Great question, AlgoMaster99! Dijkstra's is fundamental. The key to the manual trace is always to pick the node with the *absolutely smallest* distance among those *not yet finalized*. For your example, starting with A:
- Initialize: dist(A)=0, dist(B)=inf, dist(C)=inf, dist(D)=inf. PQ: {(0, A)}. Visited: {}.
- Extract A. dist(A)=0. Neighbors of A: B(10), C(3). Update B: dist(B) = 0 + 10 = 10. PQ: {(10, B)}. Update C: dist(C) = 0 + 3 = 3. PQ: {(3, C), (10, B)}. Visited: {A}.
- Extract C (dist 3 is min). dist(C)=3. Neighbors of C: B(4), D(8). Update B: Current dist(B) is 10. Path through C: 3 + 4 = 7. 7 < 10, so dist(B) = 7. PQ: {(7, B), (10, B)}. (Note: depending on PQ implementation, the old (10, B) might remain or be updated/removed). Update D: dist(D) = 3 + 8 = 11. PQ: {(7, B), (10, B), (11, D)}. Visited: {A, C}.
- Extract B (dist 7 is min). dist(B)=7. Neighbors of B: C(1), D(2). Neighbor C is already visited. Update D: Current dist(D) is 11. Path through B: 7 + 2 = 9. 9 < 11, so dist(D) = 9. PQ: {(9, D), (10, B), (11, D)}. Visited: {A, C, B}.
- Extract D (dist 9 is min). dist(D)=9. Neighbors of D: A(7). Neighbor A is already visited. Visited: {A, C, B, D}.
- PQ is empty.
Final shortest distances from A: dist(A)=0, dist(B)=7, dist(C)=3, dist(D)=9.

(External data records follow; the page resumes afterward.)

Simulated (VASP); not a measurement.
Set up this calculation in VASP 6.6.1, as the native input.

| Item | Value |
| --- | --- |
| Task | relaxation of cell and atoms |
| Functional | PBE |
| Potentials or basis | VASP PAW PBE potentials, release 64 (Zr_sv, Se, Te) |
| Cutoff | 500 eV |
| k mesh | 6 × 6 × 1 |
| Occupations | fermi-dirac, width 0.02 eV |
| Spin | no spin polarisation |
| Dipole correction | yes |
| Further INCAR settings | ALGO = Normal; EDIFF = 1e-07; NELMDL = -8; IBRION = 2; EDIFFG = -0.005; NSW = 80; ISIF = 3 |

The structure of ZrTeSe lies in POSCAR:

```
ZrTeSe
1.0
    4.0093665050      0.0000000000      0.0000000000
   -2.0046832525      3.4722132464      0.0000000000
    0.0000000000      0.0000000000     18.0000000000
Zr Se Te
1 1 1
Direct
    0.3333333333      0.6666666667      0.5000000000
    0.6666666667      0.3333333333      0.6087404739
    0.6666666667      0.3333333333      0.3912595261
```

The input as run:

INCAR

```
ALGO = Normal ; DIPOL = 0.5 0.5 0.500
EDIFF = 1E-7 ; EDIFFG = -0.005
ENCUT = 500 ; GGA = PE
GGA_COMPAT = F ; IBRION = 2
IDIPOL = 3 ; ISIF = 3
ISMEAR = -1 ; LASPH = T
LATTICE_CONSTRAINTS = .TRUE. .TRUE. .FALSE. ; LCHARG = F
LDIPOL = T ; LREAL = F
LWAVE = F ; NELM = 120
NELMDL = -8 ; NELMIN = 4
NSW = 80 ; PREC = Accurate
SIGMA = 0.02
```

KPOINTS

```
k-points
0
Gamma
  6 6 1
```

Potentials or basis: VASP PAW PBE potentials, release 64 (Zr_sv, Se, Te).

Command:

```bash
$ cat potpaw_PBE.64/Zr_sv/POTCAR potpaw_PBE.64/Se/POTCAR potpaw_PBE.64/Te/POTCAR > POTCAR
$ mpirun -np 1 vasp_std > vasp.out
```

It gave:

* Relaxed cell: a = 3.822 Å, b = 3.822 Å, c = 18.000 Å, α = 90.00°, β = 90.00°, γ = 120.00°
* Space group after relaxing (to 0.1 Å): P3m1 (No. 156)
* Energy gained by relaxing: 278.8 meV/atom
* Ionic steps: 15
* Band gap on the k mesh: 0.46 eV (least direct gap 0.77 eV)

For implementation, a binary heap for the priority queue gives O((V+E) log V) or O(E log V) if we are careful with PQ updates (decrease-key operation). A Fibonacci heap can achieve O(E + V log V), which is better for dense graphs, but often has higher constant factors in practice.
A common pitfall is forgetting to check `if dist > distances[u]: continue` after extracting from the PQ. This handles stale entries when a shorter path to `u` was found after `u` was initially added to the PQ.